LE-PAVD: Learning-Enhanced Physics-Aware Vehicle Dynamics for High-Speed Autonomous Navigation
For autonomous racing controllers operating at handling limits, LE-PAVD provides a compact, physics-grounded dynamics model that improves predictive accuracy and closed-loop performance with lower computational cost.
LE-PAVD integrates physics priors with learned components to model nonlinear vehicle dynamics for high-speed autonomous racing. It reduces average displacement error by 16.1%, final displacement error by 20.6%, and yaw-rate RMSE by 91.3% versus a deep dynamics baseline, while using 21.6% fewer FLOPs and achieving 1.50× faster inference.

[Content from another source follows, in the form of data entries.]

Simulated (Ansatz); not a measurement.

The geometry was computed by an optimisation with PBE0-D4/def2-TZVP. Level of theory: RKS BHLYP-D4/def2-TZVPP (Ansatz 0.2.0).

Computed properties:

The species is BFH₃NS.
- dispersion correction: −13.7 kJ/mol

Accurate modeling of nonlinear vehicle dynamics is essential for high-speed autonomous racing, where controllers operate at the handling limits. Model-based methods are interpretable but rely on simplifying assumptions, while purely learned models capture nonlinearities yet often lack physical consistency and generalization. We propose LE-PAVD (Learning-Enhanced Physics-Aware Vehicle Dynamics), a hybrid model that integrates physics priors with learned components. Our architecture adds four components: load-sensitive Pacejka tire forces, longitudinal load transfer, lateral tire-force effects, and rate-limited actuator inputs. Trained end-to-end on simulation and real-world telemetry, LE-PAVD enforces physical consistency while improving state prediction accuracy. On an unseen track, LE-PAVD reduces average displacement error (ADE) by 16.1$\%$, final displacement error (FDE) by 20.6$\%$, and lowers yaw-rate root mean squared error (RMSE) by 91.3$\%$ versus a deep dynamics baseline, while using 21.6$\%$ fewer FLOPs and achieving approximately 1.50$\times$ faster inference. In closed-loop simulations, LE-PAVD consistently outperforms the baseline by achieving faster lap times by 17.4$\%$ on a training track and 9.5$\%$ on a test track, without any track boundary violations. Overall, LE-PAVD offers a compact, physics-grounded dynamics backbone that improves predictive fidelity and closed-loop performance while reducing inference cost.